With the presidential election campaign now off to an official start in Uganda, the gloves are coming off in this political arena that is not particularly well-known for gentlemanly circumspection.
I suppose credit should really go to the present incumbent, the ever-jovial Yoweri Kaguta Museveni, who, while introducing a sort of one-party system in all but name (preferring to call it a “no-party” system), has nevertheless ensured that freedom of speech should be of paramount importance in the country, especially after the lethal paranoia of the
Idi Amin years.
Museveni was a key military player in the war that was waged to overthrow Amin, and the main man in the subsequent war that brought an end to the corrupt and brutal Obote regime that followed it. He continues to demonstrate his military prowess in the steady gains he is making against insurgent rebel armies that have been bleeding the rural areas to the north and west – although his Congo campaign is less of a success and is regarded with increasing unpopularity at home.
But in his political persona Museveni’s easygoing charm, his down to earth, man-of-the-people delivery and his ability to please most of the people all of the time in this country of deep-seated ethnic and religious enmities puts him light years ahead of all other candidates in this quest for election to his third presidential term.
It is hard to imagine any other African president who can laugh off the most hysterical criticism the way Museveni does. Far from retreating into a sulky laager, as some of our leaders do, or reacting with lethal venom, as others might, his style is to challenge his critics to prove their allegations in open debate. And if the debate proves to be inconclusive, the president is likely to laugh and encourage his opponent to accept that there are times when it is just not possible to find agreement, and be the first to demonstrate that he harbours no hard feelings.
In their efforts to undermine him, Museveni’s opponents frequently tie themselves up in the most unlikely of knots. Paul Ssemogerere, veteran politician and leader of the Democratic Party, found himself locked up and interrogated by the police just before New Year’s eve when he was caught up in an apparent plot, along with his son and another relative, to try to forge the president’s signature on to documents purporting to show Museveni’s top-secret plans to destabilise neighbouring states, and secretly support rampant corruption at home.
Far from showing anger, Museveni jovially ordered his chief of police to release the trio and let them stew in their embarrassment until they were brought to trial.
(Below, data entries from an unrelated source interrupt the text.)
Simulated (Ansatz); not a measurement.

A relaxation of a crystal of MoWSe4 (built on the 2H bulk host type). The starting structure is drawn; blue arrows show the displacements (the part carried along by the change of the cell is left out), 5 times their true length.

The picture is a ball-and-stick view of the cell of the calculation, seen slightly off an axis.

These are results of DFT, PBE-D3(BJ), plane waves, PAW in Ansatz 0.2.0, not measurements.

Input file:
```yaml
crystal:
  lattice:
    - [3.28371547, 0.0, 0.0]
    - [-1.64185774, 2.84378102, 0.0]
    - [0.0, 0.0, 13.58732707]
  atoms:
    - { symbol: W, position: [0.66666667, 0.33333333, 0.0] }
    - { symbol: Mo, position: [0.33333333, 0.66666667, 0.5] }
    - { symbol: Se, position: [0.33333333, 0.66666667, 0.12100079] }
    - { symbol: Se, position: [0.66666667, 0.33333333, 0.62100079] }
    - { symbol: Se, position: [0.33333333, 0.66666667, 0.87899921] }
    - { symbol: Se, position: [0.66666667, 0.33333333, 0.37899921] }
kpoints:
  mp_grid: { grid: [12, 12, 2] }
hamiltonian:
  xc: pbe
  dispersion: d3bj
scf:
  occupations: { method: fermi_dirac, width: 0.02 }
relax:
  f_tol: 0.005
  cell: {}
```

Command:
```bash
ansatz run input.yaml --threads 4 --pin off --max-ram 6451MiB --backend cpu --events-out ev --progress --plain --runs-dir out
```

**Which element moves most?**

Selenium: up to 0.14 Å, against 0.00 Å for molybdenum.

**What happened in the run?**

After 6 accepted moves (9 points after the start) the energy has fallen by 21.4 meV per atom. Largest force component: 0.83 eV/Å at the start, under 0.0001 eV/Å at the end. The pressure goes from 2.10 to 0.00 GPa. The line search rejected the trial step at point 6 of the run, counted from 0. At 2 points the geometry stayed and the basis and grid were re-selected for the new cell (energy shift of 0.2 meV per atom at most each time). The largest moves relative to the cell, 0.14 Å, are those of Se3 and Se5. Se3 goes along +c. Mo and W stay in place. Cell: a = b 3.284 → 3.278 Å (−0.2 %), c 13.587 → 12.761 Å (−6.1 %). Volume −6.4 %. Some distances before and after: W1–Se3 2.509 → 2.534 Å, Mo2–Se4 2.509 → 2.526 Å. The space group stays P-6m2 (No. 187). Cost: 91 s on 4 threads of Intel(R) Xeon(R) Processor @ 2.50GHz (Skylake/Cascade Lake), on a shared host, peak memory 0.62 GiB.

Museveni tends to stand aside while his opponents’ embarrassing antics are widely reported in Uganda’s vigorous media. If he feels inclined to do so, he will sometimes personally enter the fray to give a carefully considered refutation of some of the accusations against him. But most of the time he just lets things be, leaving the people to make their own judgements.
The media attacks against him can sometimes sink quite low, but they also tend to be entertaining, in true Ugandan style. A commentator in the independent daily, The Monitor, recently published a scathing attack on Museveni’s National Resistance Movement, based on a comparison between the movement’s political style and the high-handed behaviour of the defunct Banyankole aristocracy. (Museveni, he did not need to point out, is himself a Munyankole.)
According to this commentator, Banyankole aristocrats used to surround themselves with sycophants, known as abanyampi (“those who fart”). When the aristocrats were paying official visits or attending important meetings, so the story goes, one or more of these abanyampi would always be in attendance, ready to take the rap if an aristocrat should happen to accidentally break wind in polite company. In return for this relatively painless service, the abanyampi could reasonably expect some personal advantage.
Museveni, the writer suggests, behaves no better than the average Munyankole aristocrat of yore, surrounding himself with toadies who bend over backwards not to be seen to be stepping out of line, and axing anyone who defies his edict. Unfortunately, the writer could find nothing more than broad generalisations and rehashed rumours to support his allegations. And for the average citizen the president’s record of openness to this kind of criticism, aired in the basest of language at times, speaks for itself.
It is hard to believe, of course, that there is such a thing as a politician who does not have a few hundred hidden agendas and is not possessed of an insatiable lust for power and personal aggrandisement. And yet however hard they wrack their brains and hatch complex plots to which they clumsily try to append his signature, Museveni’s opponents have not yet come up with convincing evidence of these traits in the wily old lion.
This week in Kampala the race to unseat Museveni began in earnest, with a rush of candidates seeking to secure their nominations for the presidential election. Most of them appeared in stiff three-piece suits, riding into the arena like conquering Caesars, surrounded by bands of desperate-looking supporters.
The man himself, meanwhile, casually sauntered in at the tail of the pack, wearing his trademark, broad-brimmed farmer’s hat as he bounced towards Kololo stadium on the back of a boda-boda motorcycle taxi. The ecstatic crowds he drew outnumbered the offerings of the opposition by a factor of several thousand to one it would seem.
For all the dust that has been raised on the track, it’s a one-horse race yet again. And Museveni, you can be pretty sure, is the name of that horse – a phenomenon all of his own making, simultaneously showman, shaman and sheik.